Geography is never neutral. In South Africa, this truth is written into the landscape with particular violence. Apartheid was, at its core, a spatial project — a systematic reorganisation of land, movement, and proximity designed to control who could be where, and under what conditions. Townships were placed far from economic centres. Highways were routed to separate communities. Natural features — rivers, hills, buffer zones of open land — were weaponised as racial boundaries.

Three decades into democracy, these spatial legacies persist. Understanding South African culture without understanding South African geography is impossible.

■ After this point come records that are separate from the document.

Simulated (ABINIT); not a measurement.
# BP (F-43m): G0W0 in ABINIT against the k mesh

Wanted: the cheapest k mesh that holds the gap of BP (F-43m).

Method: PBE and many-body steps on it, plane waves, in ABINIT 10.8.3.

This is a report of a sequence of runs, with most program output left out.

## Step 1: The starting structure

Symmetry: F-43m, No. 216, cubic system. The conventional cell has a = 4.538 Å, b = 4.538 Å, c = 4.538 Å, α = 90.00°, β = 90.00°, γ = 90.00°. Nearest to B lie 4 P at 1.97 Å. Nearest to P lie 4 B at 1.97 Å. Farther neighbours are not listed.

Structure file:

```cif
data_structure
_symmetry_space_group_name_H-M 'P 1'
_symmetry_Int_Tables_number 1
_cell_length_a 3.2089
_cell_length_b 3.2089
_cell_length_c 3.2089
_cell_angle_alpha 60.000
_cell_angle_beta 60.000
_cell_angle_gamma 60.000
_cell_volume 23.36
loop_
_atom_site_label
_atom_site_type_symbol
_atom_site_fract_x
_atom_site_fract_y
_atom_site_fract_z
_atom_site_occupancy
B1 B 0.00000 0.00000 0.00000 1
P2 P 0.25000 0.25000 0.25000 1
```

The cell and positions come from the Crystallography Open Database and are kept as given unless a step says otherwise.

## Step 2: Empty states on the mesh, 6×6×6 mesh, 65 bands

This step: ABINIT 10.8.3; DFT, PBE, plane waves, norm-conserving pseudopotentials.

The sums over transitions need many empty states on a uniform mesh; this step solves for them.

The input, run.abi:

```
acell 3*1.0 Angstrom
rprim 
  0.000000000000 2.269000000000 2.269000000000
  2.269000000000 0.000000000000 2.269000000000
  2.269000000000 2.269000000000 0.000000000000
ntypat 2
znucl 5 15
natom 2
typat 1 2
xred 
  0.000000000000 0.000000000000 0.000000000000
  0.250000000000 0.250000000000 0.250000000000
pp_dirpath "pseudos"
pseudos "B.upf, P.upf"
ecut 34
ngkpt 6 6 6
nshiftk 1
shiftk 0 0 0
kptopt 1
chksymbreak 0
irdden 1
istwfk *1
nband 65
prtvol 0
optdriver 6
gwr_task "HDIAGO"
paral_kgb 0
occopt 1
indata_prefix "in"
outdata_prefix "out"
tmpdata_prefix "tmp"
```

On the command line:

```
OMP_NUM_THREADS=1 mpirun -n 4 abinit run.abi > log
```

Apartheid’s Spatial Architecture

The Group Areas Act of 1950 was perhaps apartheid’s most consequential piece of legislation. It designated specific areas for specific racial groups, forcing the mass relocation of communities and creating the urban geography that still defines South African cities today. District Six in Cape Town, Sophiatown in Johannesburg, Cato Manor in Durban — these forced removals are well documented. Less often discussed is how profoundly they reshaped the cultural identities of the communities they displaced.

“Place is not a backdrop to culture. Place is culture. When you destroy a neighbourhood, you destroy a way of being in the world.”

The buffer zones between apartheid’s racial zones were designed to be empty — spaces of nothing. But nothing is ever truly empty. These interstitial spaces have become some of the most culturally productive landscapes in post-apartheid South Africa, occupied by informal settlements, markets, and creative communities that exist precisely because they were never planned for.

The Coast as Cultural Boundary

Durban’s relationship with the Indian Ocean has produced a cultural identity distinct from anywhere else in South Africa. Growing up on the east coast means growing up between cultures — Zulu, Indian, coloured, and white communities shaped by centuries of oceanic trade, indentured labour, and coastal geography. The ocean is not a boundary; it is a connector, linking KwaZulu-Natal to the broader Indian Ocean world: Madagascar, Mozambique, India, Southeast Asia.

This geographic position produces a particular kind of cultural fluidity. Durban’s food culture — bunny chow, gatsby, samoosas alongside phutu and achar — is a material expression of Indian Ocean cosmopolitanism. Its music scenes (from maskandi to gqom) draw on rhythmic traditions that travel along oceanic routes. Its fashion mixes African, Indian, and Western aesthetics in ways that inland cities cannot replicate.

Johannesburg: The Vertical City

If Durban is shaped by the ocean, Johannesburg is shaped by the mine. Built on gold, the city’s landscape is literally constructed from extraction. Mine dumps — those yellow-grey hills of processed earth — are the city’s most visible geographical features, monuments to the labour and capital that built modern South Africa.

The mine created Johannesburg’s defining cultural pattern: migration. Workers came from across Southern Africa to work underground, bringing languages, traditions, and aspirations that mixed in the hostels, shebeens, and streets of the city. This migration produced Johannesburg’s extraordinary cultural density — and its extraordinary inequality. The geography of the mine is a geography of power, and it continues to shape who lives where, who has access to what, and who gets to imagine a future.

Rural Landscapes and Knowledge Systems

Beyond the cities, South Africa’s rural landscapes carry knowledge systems that urban-centred research often overlooks. The communal lands of the Eastern Cape, the agricultural landscapes of Limpopo, the semi-arid Karoo — each produces distinct cultural practices intimately tied to ecological conditions.

These are not “traditional” communities frozen in time. They are dynamic cultures actively negotiating the pressures of urbanisation, climate change, and economic marginalisation. Their knowledge of land — how to read weather patterns, manage grazing rotations, maintain soil fertility, and sustain water systems — represents centuries of accumulated ecological intelligence that formal research institutions are only now beginning to recognise.

Geography as Method

For us, geography is where the observation starts. We approach every project by first understanding the landscape — physical, political, cultural — in which it sits. Walking the ground. Learning the spatial histories. Paying attention to the ways that identity in South Africa is shaped by, and inseparable from, the land on which it plays out.